Today we’re doing chickpeas for breakfast, and not the savory kind! These chickpea almond pancakes are grain-free, full of nutrition (but also some sugar), and perfect with a drizzle of maple syrup. In case you’re joining mid-month, my Vegan MoFo 2014 theme is Legume Appreciation Month. All throughout September I will be sharing recipes that, well, appreciate legumes! Click here for the introduction post.
I absolutely LOVE pancakes. I don’t eat them very often, though. For one thing, I am too ravenously hungry in the mornings to spend time measuring things. I usually go for immediate breakfast gratification in the form of overnight oats. For another, as I’ve mentioned before, I don’t take well to large amounts of sugar. A typical stack of pancakes will send me into a food coma for the next few hours.
That said, I will admit that food comas are totally worth it sometimes. We had breakfast-for-dinner in acknowledgement of this possibility, but I did also take some steps to reduce the glycemic index in this recipe, so that it’s easier to enjoy these pancakes at any time of day.

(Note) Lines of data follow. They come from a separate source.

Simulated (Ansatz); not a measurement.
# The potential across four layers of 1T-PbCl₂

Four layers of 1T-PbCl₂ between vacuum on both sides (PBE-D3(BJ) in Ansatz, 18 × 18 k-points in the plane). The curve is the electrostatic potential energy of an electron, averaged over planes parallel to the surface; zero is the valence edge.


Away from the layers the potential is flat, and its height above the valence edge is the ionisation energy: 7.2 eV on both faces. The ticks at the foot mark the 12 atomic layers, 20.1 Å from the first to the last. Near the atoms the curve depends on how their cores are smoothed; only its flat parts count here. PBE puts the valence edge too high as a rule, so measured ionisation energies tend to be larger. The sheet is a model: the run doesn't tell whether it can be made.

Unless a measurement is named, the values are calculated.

I know from making savory chickpea pancakes in the past that chickpea flour has a delightfully fluffy texture. I also used part almond flour to add a little bit of sweetness and nutty flavor. Thanks to the coconut milk, there is no danger of the pancakes being gummy – and thanks to the lack of grains in the batter, there is no danger of overmixing! I love that. Seeing lumps in my batter always just feels wrong. Even if they’re supposed to be there.
The legume breakfast recipe I originally had planned was a vegan strata, and that did NOT turn out. Trust me. It was kind of a blessing in disguise, though, because these chickpea almond pancakes were fabulous. Just promise me that you will use real maple syrup. It doesn’t have to be the fancy grade. I usually just buy the store brand, so it’s really not terribly expensive, and it’s so worth it.
Chickpea Almond Pancakes
- 1/2 cup + 2 tbsp coconut milk (the kind that comes in a can, shaken thoroughly), plus more as needed
- 1 tsp apple cider vinegar
- 3 tbsp maple syrup
- 2 tbsp coconut sugar
- 1 tsp vanilla extract
- 1/4 tsp almond extract (optional)
- 3/4 cup chickpea flour
- 1/4 cup almond meal (I use homemade)
- 1/4 tsp baking powder
- 1/4 tsp baking soda
- 1/8 tsp salt
- 1/4 tsp ground cinnamon
- coconut oil (spray or regular), for cooking
- In a small bowl, stir together the coconut milk and vinegar, and let sit for 5 minutes.
- Whisk in the maple syrup, coconut sugar, vanilla extract, and almond extract if using.
- In a separate bowl, stir together the chickpea flour, almond meal, baking powder, baking soda, salt, and cinnamon.
- Pour the wet mixture into the dry and stir to combine until smooth. If the mixture seems thick (you want it just barely thin enough to be pour-able - like regular pancake batter), add more coconut milk or water, 1 tb. at a time, until the right consistency is reached.
- Heat a large skillet and spray with oil, or add a small pat of oil if you don't have a sprayer. Make sure the oil is evenly distributed on the surface of the pan.
- Add scoops of batter roughly 1/4 cup in size - or however large you prefer. Don't try to crowd the pan with too many pancakes. I was able to do 3 at a time in my skillet.
- Cook the pancakes at just slightly below medium heat, until they are set all the way through and starting to pull away around the sides, about 5 minutes, depending on the size of your pancakes.
- Gently flip the pancakes and cook on the other side for another minute or two, until browned.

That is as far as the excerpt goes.